Lessons for today from Europe's history

Folkestone Road of Remembrance during World War One

Folkestone Road of Remembrance during World War One

Next weekend, the 3rd and 4th October, the Step Short project will be organising a programme of talks, walks, and events all marking the role Folkestone played during the First World War. These activities will be based around the University Centre and Quarterhouse in Folkestone and you can find out more details on the Go Folkestone website www.gofolkestone.org.uk

As Chairman of the Step Short project I believe it is important that we keep in touch with our history and particularly of such momentous events as that war. Folkestone played a pivotal role as the major port of embarkation for troops to the Western Front, and it is possible that most people in Britain have an ancestor who was here at some point at that time. My hope is that through events like those planned for this weekend we will raise awareness of our history and also for the objectives of the Step Short project to create a new memorial along the Road of Remembrance and information points for visitors and residents by the time of the centenary of the outbreak of the war in 2014.
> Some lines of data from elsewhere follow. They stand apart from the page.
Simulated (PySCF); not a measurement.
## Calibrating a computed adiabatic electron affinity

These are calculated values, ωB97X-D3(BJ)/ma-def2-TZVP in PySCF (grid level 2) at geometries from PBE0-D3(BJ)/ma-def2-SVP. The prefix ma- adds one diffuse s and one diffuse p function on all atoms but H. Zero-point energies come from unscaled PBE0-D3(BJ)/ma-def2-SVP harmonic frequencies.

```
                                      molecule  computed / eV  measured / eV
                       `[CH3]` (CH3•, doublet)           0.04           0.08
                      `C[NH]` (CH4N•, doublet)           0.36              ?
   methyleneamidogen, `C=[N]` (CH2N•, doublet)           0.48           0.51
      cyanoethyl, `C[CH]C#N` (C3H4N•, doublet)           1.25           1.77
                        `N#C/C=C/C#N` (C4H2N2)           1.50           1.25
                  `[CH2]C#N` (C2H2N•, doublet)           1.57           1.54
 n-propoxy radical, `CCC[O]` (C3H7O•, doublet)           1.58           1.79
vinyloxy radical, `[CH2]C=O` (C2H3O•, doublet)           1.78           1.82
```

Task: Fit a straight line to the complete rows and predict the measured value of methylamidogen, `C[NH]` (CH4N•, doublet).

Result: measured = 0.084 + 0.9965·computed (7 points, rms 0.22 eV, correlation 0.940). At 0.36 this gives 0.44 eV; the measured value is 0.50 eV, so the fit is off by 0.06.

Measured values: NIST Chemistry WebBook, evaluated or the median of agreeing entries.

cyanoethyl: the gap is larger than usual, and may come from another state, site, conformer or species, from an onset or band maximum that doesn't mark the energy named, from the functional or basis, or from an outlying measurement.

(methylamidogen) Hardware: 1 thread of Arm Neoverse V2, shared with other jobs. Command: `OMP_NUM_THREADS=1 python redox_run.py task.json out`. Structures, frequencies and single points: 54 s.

Twenty years ago, when I was studying for my GCSE’s, I went on one of the First World War battle field tours with my school. These trips are increasingly popular and mine certainly left a lasting impression. But whilst I was there in the autumn of 1989, interested to learn more about a major event in European history, another was building up to its climax. Over the next few weeks we will see the 20th anniversaries of the revolutions in Eastern Europe that brought the end of communist government.

We now take for granted the fact that we can travel freely across Europe, and take the short walk through the Brandenburg Gate in Berlin, which was previously closed with the Wall, guards and barbed wire. Those former communist countries are now members of the European Union, but I think it is important that we remember at this time that the EU is not an end in itself, but just a tool that has been created by the nations of Europe to promote peace and improve their mutual prosperity.

As we have learned from history, all organisations need to adapt if they are to survive and the EU is the same. It must become less bureaucratic, detail obsessed and inward looking. It must also become more open to the people and the scrutiny that comes from honest debate. That is why it was wrong for the Government to cancel the referendum they promised on the new European Treaty that effectively creates a constitution for the EU. We should all say no to no say. I would also say no to this Treaty which centres too much power in Brussels away from national governments and the people they serve.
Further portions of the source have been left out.